3.1. Introduction to Configurable Processor Architectures

The customary design method for achieving high performance at low clock rates—both at the board and chip level—is to design custom accelerator blocks. On SOCs, these are called RTL blocks and are most often manually developed using Verilog or VHDL. However, custom-designed RTL blocks are not usually firmware programmable because it takes a lot of extra design work to make them programmable. Consequently, most custom-designed logic blocks created for specific acceleration purposes are relatively inflexible. This inflexibility elevates design risk because an SOC that incorporates such blocks must be redesigned to accommodate any design changes brought on by bugs, specification changes, or other market forces.

It is possible to boost a microprocessor’s performance for specific applications by adding execution resources directly to the processor’s ISA. This is the underlying premise behind the development of configurable processor cores or ASIPs. ISA extension is not new. Processor vendors have long added ISA extensions to enhance application performance. The best-known ISA extensions are probably the enhancements made to Intel’s 8086 processor by the 8087 floating-point coprocessor and the MMX and SSE multimedia extensions added to Intel’s Pentium processor family. These examples demonstrate that it’s quite possible to significantly improve a processor’s execution performance for specific tasks through ISA extension.

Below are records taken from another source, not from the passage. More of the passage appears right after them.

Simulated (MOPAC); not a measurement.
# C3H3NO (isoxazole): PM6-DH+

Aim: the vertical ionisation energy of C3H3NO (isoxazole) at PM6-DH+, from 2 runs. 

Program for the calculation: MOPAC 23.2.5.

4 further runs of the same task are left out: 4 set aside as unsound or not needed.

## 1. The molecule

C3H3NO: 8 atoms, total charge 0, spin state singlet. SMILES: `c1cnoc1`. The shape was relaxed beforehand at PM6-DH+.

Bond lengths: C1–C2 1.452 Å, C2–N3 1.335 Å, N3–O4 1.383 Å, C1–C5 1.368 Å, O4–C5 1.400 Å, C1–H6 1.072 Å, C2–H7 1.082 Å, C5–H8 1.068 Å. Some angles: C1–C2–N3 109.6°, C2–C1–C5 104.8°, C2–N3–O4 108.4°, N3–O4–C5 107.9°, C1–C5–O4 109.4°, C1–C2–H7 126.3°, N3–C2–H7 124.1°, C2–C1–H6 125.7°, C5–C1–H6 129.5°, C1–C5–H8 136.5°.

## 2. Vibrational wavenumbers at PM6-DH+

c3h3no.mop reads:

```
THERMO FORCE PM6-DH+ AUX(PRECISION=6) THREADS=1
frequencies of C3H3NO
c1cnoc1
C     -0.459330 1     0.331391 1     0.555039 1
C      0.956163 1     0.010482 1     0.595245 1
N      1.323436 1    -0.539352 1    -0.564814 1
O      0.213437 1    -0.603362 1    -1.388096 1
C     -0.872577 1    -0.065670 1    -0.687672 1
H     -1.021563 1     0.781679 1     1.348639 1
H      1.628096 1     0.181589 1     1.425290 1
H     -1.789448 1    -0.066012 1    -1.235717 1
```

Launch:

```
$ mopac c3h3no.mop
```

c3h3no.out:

Note that ISA extension should be used to make a good ISA better, not to shore up an ISA that’s poorly suited to SOC design in the first place. This chapter introduces just such an SOC-friendly ISA, that of Tensilica’s Xtensa microprocessor core. The Xtensa architecture was designed from the start to serve as an on-chip microprocessor core. Consequently, it was designed to be a small, fast 32-bit processor core.

In those characteristics, the Xtensa ISA follows the RISC heritage traced back to IBM’s 801 project in the 1970s and the RISC microprocessor work of John Hennessy at Stanford University and David Patterson at the University of California at Berkeley in the 1980s. The result of this research produced small, fast processor architectures with several characteristic features:

  • Load/store architecture

    - no memory references except for load and store instructions

  • 3-operand instruction orientation

    - two operand sources, one result destination

  • Large general-purpose register file

    - supports the load/store architecture

  • Single-cycle instructions

    - for simplicity and speed

  • Pipelined operation

    - produces the single-cycle instruction throughput.

The Xtensa ISA shares all of these characteristics with the earlier RISC processor architectures. However, the architects of the Xtensa ISA realized that memory footprint would be critically important for on-chip processors using on-chip SOC memory (on-chip SOC memory is much more expensive than memory contained in standard memory chips), so the Xtensa architecture deviates from the traditional RISC fixed-size instruction to reduce the memory footprint of firmware. The basic Xtensa ISA contains a mix of 16- and 24-bit instructions. These 16- and 24-bit instructions all perform 32-bit operations, so they are just as powerful as the 32-bit instructions of the older RISC architectures—they’re merely smaller, which reduces program size and therefore reduces on-chip memory costs.

The original RISC processors employed fixed-size instructions of 32 bits to simplify the processor’s fetch/decode/execute circuitry but the mechanism that converts incoming instruction words into 16- and 24-bit instructions in the Xtensa processor is not complex. The amount of memory saved through the use of 16- and 24-bit instructions more than compensates for the gates used to implement the processor’s mixed-size instruction-fetch and instruction-decode unit.

Because an Xtensa processor’s instruction-fetch cycle retrieves more than one instruction per cycle (including fractions of an instruction word) and because a single Xtensa instruction can cross an aligned fetch (word) boundary, the Xtensa processor stores fetched words from the instruction stream in a FIFO holding buffer. For the base Xtensa ISA, the holding buffer is 32 bits wide and two entries deep. It can be deeper and wider for certain Xtensa processor configurations.

In addition to supporting the 16- and 24-bit instructions in the Xtensa processor’s base ISA, this mixed-size instruction-fetch and instruction-decode unit also supports extended 32- and 64-bit instructions that can be added to the configurable Xtensa processor. Some of the pre-configured Diamond Standard series processor cores have been extended in this manner. These processor cores are discussed in later chapters of this book.